I hate to ask this, but are you sure it's the sort line that's the
culprit, or could some other manipulation be causing the out-of-memory
problems? I've done lots of sort-and-assigns just like you're doing,
and even on very large arrays of hashrefs (circa 100k elements) the
overhead from the sort is never more than a few hundred kilobytes.
Now to digress (or possibly not) there is one behavior peculiar to
sorting arrays of references that I don't understand (and perhaps this
-- or a variant -- is what's biting you)...
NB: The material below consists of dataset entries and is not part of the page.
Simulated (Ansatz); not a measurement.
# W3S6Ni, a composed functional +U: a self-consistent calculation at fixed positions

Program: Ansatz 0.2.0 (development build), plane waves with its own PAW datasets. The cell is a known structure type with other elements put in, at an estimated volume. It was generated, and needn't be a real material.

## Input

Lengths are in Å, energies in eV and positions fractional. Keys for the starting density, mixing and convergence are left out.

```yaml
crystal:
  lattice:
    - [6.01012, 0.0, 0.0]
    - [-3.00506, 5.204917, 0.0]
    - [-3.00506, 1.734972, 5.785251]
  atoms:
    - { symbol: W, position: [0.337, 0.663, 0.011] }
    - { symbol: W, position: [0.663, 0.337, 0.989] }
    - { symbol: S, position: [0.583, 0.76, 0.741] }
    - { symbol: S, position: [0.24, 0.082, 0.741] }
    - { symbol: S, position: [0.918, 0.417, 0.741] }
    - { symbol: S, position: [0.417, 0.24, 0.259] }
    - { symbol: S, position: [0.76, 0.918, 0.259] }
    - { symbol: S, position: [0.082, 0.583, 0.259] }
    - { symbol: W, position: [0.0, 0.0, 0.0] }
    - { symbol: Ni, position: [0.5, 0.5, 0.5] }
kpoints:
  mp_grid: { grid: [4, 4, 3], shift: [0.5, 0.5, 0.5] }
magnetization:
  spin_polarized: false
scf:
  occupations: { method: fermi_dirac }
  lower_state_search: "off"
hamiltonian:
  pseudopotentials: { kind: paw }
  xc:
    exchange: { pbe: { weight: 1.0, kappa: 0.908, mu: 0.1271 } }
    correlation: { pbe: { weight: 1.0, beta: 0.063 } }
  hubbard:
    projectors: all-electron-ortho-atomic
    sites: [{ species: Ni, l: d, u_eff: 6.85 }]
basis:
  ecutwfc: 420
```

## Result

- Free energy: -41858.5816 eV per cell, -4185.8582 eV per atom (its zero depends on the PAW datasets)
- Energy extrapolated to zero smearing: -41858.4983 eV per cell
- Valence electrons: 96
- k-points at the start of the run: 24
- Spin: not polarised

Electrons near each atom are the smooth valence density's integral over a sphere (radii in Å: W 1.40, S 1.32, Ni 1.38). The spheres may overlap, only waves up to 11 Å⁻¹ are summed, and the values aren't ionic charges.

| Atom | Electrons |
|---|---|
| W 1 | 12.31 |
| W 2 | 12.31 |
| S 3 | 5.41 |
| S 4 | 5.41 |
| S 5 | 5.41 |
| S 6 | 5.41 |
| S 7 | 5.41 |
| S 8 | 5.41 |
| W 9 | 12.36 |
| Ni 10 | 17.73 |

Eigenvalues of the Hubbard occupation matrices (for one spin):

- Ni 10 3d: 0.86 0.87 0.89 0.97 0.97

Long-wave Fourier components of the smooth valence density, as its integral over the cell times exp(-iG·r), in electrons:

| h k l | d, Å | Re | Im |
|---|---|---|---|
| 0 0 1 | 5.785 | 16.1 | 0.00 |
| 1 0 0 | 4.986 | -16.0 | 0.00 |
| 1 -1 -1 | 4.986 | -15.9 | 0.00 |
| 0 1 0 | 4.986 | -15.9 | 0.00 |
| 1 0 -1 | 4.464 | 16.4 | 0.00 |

# for @foo with 100,000 elements, this sort eats 12k of memory
@foo = sort { $foo->{bar} cmp $foo->{bar} } @foo;
# but for the same foo, this sort eats 90M !
@foo = sort @foo;
@foo = sort { $a cmp $b } @foo; # equivalent
As far as I can tell, this "bloat" happens when you try to sort
any list of references with the default comparison operator. (I'm
running 5.6.1 on linux.) It doesn't happen just because you compare
two references inside a sort block...
# requires scads of memory
@array_of_refs = sort { $a cmp $b } @array_of_refs;
# doesn't
@array_of_simple_scalars = sort { \$a cmp \$b }
@array_of_simple_scalars;
I would think that the default sort on @array_of_refs would be doing a lexical comparison on the "stringified" ref. But apparently, that's not the case. Even a attempts to force "stringification" inside the sort block (but still refer to the ref) don't fix the problem...
# scads
@array_of_stringrefs = sort { ('a: '.$a) cmp ('b: ".$b) }
@array_of_stringrefs
#scadless
@array_of_stringrefs = sort { ('a: '.$$a) cmp ('b: ".$$b) }
@array_of_stringrefs
Curiouser and curiouser. Can anyone shed any light on what might be going on here?
Kwin
|